Some of the finer points of combat include blind fire (which isn’t really a good idea given the tight ammo allowances) and gunning while running; this is a simple, but well implemented technique. You simply run in whatever direction, be it at the enemy or away, and press fire and Nathan will take care of the rest. It’s especially useful later in the adventure during some of the tougher combat sequences. You can also fire or drop grenades while hanging on a ledge, but I rarely found this useful, same goes for stealth kills actually, I never got one. And, lest I forget the hand to hand combat fighting; it seems like only the player will start one of these as the enemy is more prone to taking cover than charging straight at you, but these are fun and satisfying nonetheless. There are a few basic combos that allow Nathan to punch or drop kick a foe, but be aware you can still take damage from other mercs and enemies while doing this.
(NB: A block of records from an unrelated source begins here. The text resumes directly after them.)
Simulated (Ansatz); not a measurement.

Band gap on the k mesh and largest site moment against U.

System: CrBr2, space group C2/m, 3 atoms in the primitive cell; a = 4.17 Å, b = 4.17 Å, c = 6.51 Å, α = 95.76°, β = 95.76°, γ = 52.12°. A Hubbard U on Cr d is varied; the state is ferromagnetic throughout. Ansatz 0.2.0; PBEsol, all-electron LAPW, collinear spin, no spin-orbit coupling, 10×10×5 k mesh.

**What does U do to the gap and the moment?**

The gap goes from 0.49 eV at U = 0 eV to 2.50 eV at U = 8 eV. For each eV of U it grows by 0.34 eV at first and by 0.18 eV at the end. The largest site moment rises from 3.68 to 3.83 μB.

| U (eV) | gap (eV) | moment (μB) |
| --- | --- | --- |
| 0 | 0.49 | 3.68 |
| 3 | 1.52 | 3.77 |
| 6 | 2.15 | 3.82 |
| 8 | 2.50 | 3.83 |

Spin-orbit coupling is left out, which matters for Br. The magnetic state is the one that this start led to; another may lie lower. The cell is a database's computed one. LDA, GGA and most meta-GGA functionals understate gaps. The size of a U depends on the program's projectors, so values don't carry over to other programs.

Ultimately, the smooth controls and features of both the platforming/environment navigation and combat areas of this game are nicely polished and very easy to get the hang of. There is sufficient and often times plentiful challenge in both areas, but again, an excellent balance was achieved here that makes these sequences engaging and intense while also not being nearly so hard that you can’t survive the first time through.
This Is the Way To Go
Then again, there are many times when you will die either by trying a jump that just isn’t there, so to speak, or by getting shot up by the enemy. Regardless, Uncharted did a textbook job of handling those inevitably outcomes; I seriously wish more games would implement something like this: to put it bluntly, there is an exceedingly low amount of replaying things over again, and there are no load times. Folklore would have been a great deal more enjoyable, especially down the stretch, had it a system something like this. In Uncharted, when you die, there is a three second or so death animation, the screen goes black for a second, and bam, you’re back, just that fast. And you will often be right about where you died, either at the start of a firefight or at the start of a jumping puzzle—not some number of minutes further back. It’s awesome.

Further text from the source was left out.